SELECT * from gold.dim_customer AS OF '2023-01-01 00:00:00'
While time travel is fantastic, it does increase your storage footprint, therefore it is best practice to consider the amount of time that you want to store transactional history for a Delta table. While data lake storage tends to be quite cheap in comparison to services that do not separate compute from storage, if you do not have a process to periodically vacuum your tables, the continual retention of all historic data can really add up.
In a Lakehouse with 120 GB of daily data growth your storage account bill would be ~ 4x higher after 1 year if you aren’t Vacuuming tables and have a 30 day archival policy on files in raw. Azure Storage Cost Comparison
How to VACUUM a table?
Vacuuming a table is simple, doing it in a cost optimized manner requires additional considerations.

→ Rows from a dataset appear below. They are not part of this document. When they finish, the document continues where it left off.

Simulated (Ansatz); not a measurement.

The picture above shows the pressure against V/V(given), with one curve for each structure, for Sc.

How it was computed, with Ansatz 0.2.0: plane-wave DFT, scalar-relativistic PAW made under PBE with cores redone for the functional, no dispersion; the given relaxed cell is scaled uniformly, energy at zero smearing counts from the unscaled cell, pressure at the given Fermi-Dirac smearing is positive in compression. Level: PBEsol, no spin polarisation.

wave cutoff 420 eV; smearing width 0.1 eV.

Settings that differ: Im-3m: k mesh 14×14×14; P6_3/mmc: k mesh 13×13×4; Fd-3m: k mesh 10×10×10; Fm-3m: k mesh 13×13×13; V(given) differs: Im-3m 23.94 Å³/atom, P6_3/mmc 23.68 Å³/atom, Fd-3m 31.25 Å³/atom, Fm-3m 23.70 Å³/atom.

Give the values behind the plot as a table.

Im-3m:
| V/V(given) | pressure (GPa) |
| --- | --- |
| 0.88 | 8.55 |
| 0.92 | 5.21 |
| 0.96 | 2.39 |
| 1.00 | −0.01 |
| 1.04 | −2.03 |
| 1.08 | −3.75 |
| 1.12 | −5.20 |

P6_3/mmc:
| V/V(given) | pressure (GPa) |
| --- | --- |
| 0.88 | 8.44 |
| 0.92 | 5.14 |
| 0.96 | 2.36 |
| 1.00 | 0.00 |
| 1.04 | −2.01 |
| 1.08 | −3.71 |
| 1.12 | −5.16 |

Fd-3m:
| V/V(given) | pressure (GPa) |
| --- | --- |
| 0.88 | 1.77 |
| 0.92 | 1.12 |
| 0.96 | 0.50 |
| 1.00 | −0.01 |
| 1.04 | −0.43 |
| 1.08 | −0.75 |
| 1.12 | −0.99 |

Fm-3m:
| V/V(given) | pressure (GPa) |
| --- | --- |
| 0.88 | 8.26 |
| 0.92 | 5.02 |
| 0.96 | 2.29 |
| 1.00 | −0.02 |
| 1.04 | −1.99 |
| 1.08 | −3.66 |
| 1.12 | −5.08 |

To vacuum a table you can use the simple SparkSql syntax below:
VACUUM gold.dim_customer
Optionally you can specify the number of hours of history to be retained and/or do a dry run to retrun the top 1000 files that would be deleted if the vacuum operation were run. The default retention is 7 days or 168 hours.
VACUUM gold.dim_customer 720 True
Just like your own home, is it efficient to vacuum your floors every day? No. The same principal applies for Delta tables, as transactions take place you have an increasing number of files that are not part of the transaction log, thus adding to the cleanliness of your table, however given that the vacuum operation requires scanning all files in the Delta table directory (that do not start w/ ‘_’), in most cases it will be a waste of compute to run a vacuum operation daily or every time your Delta table gets refreshed.
Typically, engineers will run a weekly or monthly operation to vacuum all tables based on a defined retention period.
My recommendation is to apply a vacuum policy as part of your delta table refresh operation, therefore you don’t need any additional or unique job to run just to clean up your Delta tables.
While there isn’t out-of-the-box functionality to apply a Vacuum policy, it is quite doable to write a function or method to do just that. The below is an example of how you could extract the last vacuum run date to use as part of a function to conditionally Vacuum the table.
# Get the table history
schema_name = 'gold'
table_name = 'dim_customer'
history = spark.sql(f"DESCRIBE HISTORY {schema_name}.{table_name}")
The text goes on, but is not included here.